Roy Exum: My Dear Friend Luther

  • Thursday, October 23, 2014
  • Roy Exum
Roy Exum
Roy Exum

One sunny morning in June years ago, the renowned radio icon Luther Masingill was on his way back to the WDEF studios on South Broad Street when he stopped for a red light and noticed a young couple in a car idling next to his familiar light blue Ford pickup. “What caught my eye was a buck-toothed boy eating a banana in the back seat,” he explained in an aside to that day’s lunchtime cronies.

Virtually certain the family were tourists, headed towards Rock City or Ruby Falls, the greatest radio personality who ever lived immediately yelled through the open window, “Welcome to Chattanooga! Can I help you with some directions?” to which the driver replied, “No, Luther, we are just driving back to our house in St.

Elmo … ”

Luther loved the story, his humble, self-effacing style delighting those at the table, but it wasn’t lost on me that he had never seen the people in that car but -- because of his voice alone – each felt as though he was a member of their family. We all did. He greeted us every morning for years. “Put your feet on the linoleum … rise and shine and say Good Morning!”

I suspect there will be huge crowd something akin to a playoff game this afternoon at Historic Engel Stadium when, at 2 o’clock, the life of our “Luther” will be celebrated where it all first gloriously began. If ever there was a fitting stage, a funeral at the ball park where I first met the delightful maestro of microphone is just slap perfect. The truth is that I’ve known him for 65 of the 74 years as he became the longest continuous disc jockey in the history of radio.

During those very first years, I watched him call a Lookouts game by simply reading ticker tape and ad-libbing the balls and strikes. This is the truth. He had an eight-inch piece of bamboo hanging from a string and whenever there was a hit, he’d rap the hollow bamboo with his pencil and those people in radio land, so help me, could “see” the ball screaming towards center field.

I knew him in the “golden years,” when Joe Engel would pal around with Gus Chamberlain and trade baseball players for live turkeys. Joe, who was a close friend of my grandfather and owned the Lookouts in such a way he was declared “The Barnum of Baseball,” was this town’s biggest character at the time. Joe actually had his portrait painted of the back of the toilet seat in the rest room of the press box “to honor of my friends in the press,” and Luther loved to tell the stories when we’d share time together.
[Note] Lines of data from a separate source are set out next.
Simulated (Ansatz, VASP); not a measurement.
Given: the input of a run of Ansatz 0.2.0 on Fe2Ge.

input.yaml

I’ve owned two dogs, thanks to Luther, and would always laugh when he’d counsel the lady listeners, “I’ve told you time and time again … don’t put your purse on top of the car when you are unlocking the door.”

He could cause a run on the grocery stores by simply whispering “snow is in the forecast” and it was rumored he and he alone had the command to close entire school systems if the superintendent didn’t call in time. Seriously, school systems would blatantly instruct their students, “Do not call the school … listen to Luther!”

Our friendship blossomed early. One morning he played a record of Roger Williams playing “God Bless America” on the piano and I searched for a copy everywhere to no avail. It was the greatest rendition ever, outside of Kate Smith, and several days later I found a cassette Luther had made for me on my typewriter. He did stuff like that all the time – the mark of a man – and every Saturday he cut the grass at the Avondale Baptist Church out of his love for the Lord.

As soon as his son Jeff was old enough to drive he joined our sports staff and the entire Masingill family, with Mary involved in so many community events and Joanie such a charmer, have been such blessings to our community. Remember this, we didn’t lose Luther – the life lessons he taught and shared every day simply came to an end, with each listener richer for it.

I will forever be indebted by the fact in my formative years, his music selection formed my love for the “old standards,” my collection today over 12 days from end-to-end on my iPod, and, while I was left in the wake of Counting Crows and Coldplay and Smashing Pumpkins, after all these years the lyrics by Sinatra, Streisand and the “songs Luther played” still accompany my every day.

The great Indian Proverb teaches us, “All men must die but death cannot kill their names.” So it’s true, we will remember “Luther” forever, not because he reunited man and dog, or lived so long it was him who first told us of Pearl Harbor. No, instead it was as Abraham Lincoln once said, “In the end, it’s not the years of your life that count … It’s the life in your years.”

The difference was “Luther” shared those many years, every day between 6 a.m. and 10 a.m. on WDEF, and we will never forget him for it.